Michael Tyiska

Posted on Dec 7, 2024 • Edited on Dec 11, 2024

Setting Up Machine Learning Pipelines with GitOps Principles

#mlops #gitops #kubernetes #devops

In the ever-evolving world of DevOps and machine learning, building scalable and automated workflows has become a cornerstone for success. This guide walks you through setting up an end-to-end MLOps pipeline using GitOps principles, incorporating tools like Argo Workflows, Argo Events, MinIO, FastAPI, MLflow, Kubernetes, and Evidently AI. By following this setup, you’ll have a robust system to detect data drift, retrain models, and deploy them seamlessly.

Architecture Overview

This architecture is designed to handle the entire lifecycle of a machine learning model, ensuring it stays accurate and reliable over time.

Pre-Deployment

We start with Data Preparation, where raw datasets are cleaned and split into training and testing sets. Next, in Model Development, we train and evaluate multiple models using MLflow to identify the best-performing one. Finally, the best model, along with the processed datasets and reference files, is stored in MinIO for version control and easy retrieval.

CI/CD Integration

The pipeline incorporates continuous integration and deployment principles to ensure that changes to the system, whether in the codebase or data, are quickly and safely integrated. This includes linting, testing, and automated deployment steps.

Deployment

The trained model is deployed via a lightweight FastAPI application, which serves predictions and continuously monitors incoming data for drift. This ensures that the model remains accessible and up-to-date.

Post-Deployment

Using Evidently AI, the system monitors the production data for drift. If significant drift is detected, a Kubernetes CronJob triggers the retraining process. The retraining uses the updated data, and the new model is saved back to MinIO. The FastAPI app then dynamically reloads the updated model, enabling seamless updates without manual intervention.

Feedback Loop

This workflow creates a fully automated feedback loop: it detects drift, retrains models, and redeploys them, ensuring that the system remains reliable and accurate over time.

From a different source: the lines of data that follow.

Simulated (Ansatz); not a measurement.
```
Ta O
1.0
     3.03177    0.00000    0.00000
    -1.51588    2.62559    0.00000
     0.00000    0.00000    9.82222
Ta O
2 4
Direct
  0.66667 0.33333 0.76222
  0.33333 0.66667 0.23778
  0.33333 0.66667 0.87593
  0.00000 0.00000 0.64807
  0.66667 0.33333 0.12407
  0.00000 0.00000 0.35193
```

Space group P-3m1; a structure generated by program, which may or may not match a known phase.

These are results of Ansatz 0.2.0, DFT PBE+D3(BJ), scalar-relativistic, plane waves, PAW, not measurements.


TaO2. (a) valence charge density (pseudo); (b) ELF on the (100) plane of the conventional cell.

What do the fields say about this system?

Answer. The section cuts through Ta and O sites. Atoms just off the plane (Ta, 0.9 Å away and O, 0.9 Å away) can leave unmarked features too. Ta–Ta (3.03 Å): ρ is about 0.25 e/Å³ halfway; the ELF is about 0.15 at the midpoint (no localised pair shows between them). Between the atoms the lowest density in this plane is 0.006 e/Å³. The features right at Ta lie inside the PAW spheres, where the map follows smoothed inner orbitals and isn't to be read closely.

Here’s a high-level diagram of the architecture:

Getting Started

Environment Setup

This section focuses on preparing your Python environment for the MLOps pipeline. By using tools like conda and pip, we ensure that all dependencies for retraining models, deploying applications, and development are properly installed. Setting up a clean environment is critical to avoid conflicts between packages and to maintain reproducibility across systems. The MLflow server, a key component, is used to log and track your machine learning experiments in a centralized way.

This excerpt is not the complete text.